Harold Koh’s parsing of the law on Obama’s behalf in 2010 also relied on a painstaking review of evidence about the “targeting list.” How the meticulous Koh must have cringed, then, to read comments such as those by Jeffrey Addicott, who served as senior legal adviser to the Army Special Forces. Addicott readily admitted that tallies of drone “misses” were almost certainly wrong, because no matter how good the technology, “killing from that high above, there’s always the ‘oops’ factor.” It was likely that for every “bad guy” killed, there were 1.5 civilian deaths. But Addicott was not upset at the thought. “This is war and we are entitled to kill them anywhere we find them. We can kill them when they’re eating, we can kill them when they’re sleeping. They are enemy combatants, and as long as they’re not surrendering, we can kill them.”
37
Such comments revealed the love affair American leaders were having with their new technology of death. Indeed, a former U.S. intelligence official told a Reuters reporter, “Everyone has fallen in love with them.”
38

The development of drone technology expanded the CIA’s arsenal, which now incorporated micro-UAVs about the “size of a pizza platter,” capable of monitoring potential targets at close range for hours or days at a time: “It can be outside your window and you won’t hear a whisper.”
39
In an effort to assuage Pakistani outrage and protests about infringement of sovereignty, the U.S. government touted the drones’ smaller size and greater precision. In March 2010, a CIA missile—“probably no bigger than a violin case and weighing about 35 pounds”—tore through the second floor of a house in Miram Shah, in the Pakistani province of South Waziristan. It killed a top al Qaeda official “and about nine other suspected terrorists.” These were CIA accounts of the strike, of course, and they were slanted to demonstrate how accurate the newer weapons fired from drones had become. By one measure the drone got ten bad guys; by a more skeptical measure, however, the drone got one “bad guy” and nine “passersby,” so to speak.

6

THE MEANING OF TWO DEATHS

Hopefully, that “dark side” is not going to be something that’s going to forever tarnish the image of the United States abroad and that we’re going to look back on this time and regret some of the things that we did, because it is not in keeping with our values
.

—John Brennan, interview on
Frontline
, March 8, 2006

Only hours after President Obama told the nation that “justice has been done,” details about the killing of Osama bin Laden in his Pakistani compound had become a controversy. White House aides, following the president’s lead, stressed the extraordinary courage and capability of the Navy SEAL Team Six that had carried out the raid as they fought their way up to the third floor to where the author of the 9/11 attacks was ready to make his last stand. “After a firelight,” said the president, “they killed Osama Bin Laden and took custody of his body.”
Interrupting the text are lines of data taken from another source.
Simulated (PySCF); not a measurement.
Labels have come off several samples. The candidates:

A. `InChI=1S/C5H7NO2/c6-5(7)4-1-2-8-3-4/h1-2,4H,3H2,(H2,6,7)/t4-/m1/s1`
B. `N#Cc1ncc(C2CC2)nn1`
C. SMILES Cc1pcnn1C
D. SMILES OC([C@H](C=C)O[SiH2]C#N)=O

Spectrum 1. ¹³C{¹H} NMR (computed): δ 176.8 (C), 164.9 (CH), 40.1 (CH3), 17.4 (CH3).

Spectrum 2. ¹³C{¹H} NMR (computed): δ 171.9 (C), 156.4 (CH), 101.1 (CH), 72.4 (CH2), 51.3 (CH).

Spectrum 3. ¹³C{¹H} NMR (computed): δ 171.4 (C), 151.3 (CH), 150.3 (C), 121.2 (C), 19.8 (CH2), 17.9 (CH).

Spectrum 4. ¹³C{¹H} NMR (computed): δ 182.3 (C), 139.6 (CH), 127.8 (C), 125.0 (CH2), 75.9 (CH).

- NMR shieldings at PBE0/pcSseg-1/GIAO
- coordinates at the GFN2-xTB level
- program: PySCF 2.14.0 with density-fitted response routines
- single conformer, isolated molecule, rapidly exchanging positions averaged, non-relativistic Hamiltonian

The president’s aides added details that made the story sound like a reenactment of the shoot-out at the OK Corral, with the SEALs playing the role of the Earp brothers and Doc Holliday. White House press secretary Jay Carney began the next morning by reminding reporters of Obama’s vow in the 2008 presidential campaign: “We must make it clear that if Pakistan cannot or will not act, we will take out take out high-level terrorist targets like bin Laden if we have them in our sights.” Then he turned the press briefing over to John Brennan, the president’s special assistant for Homeland Security and Counterterrorism.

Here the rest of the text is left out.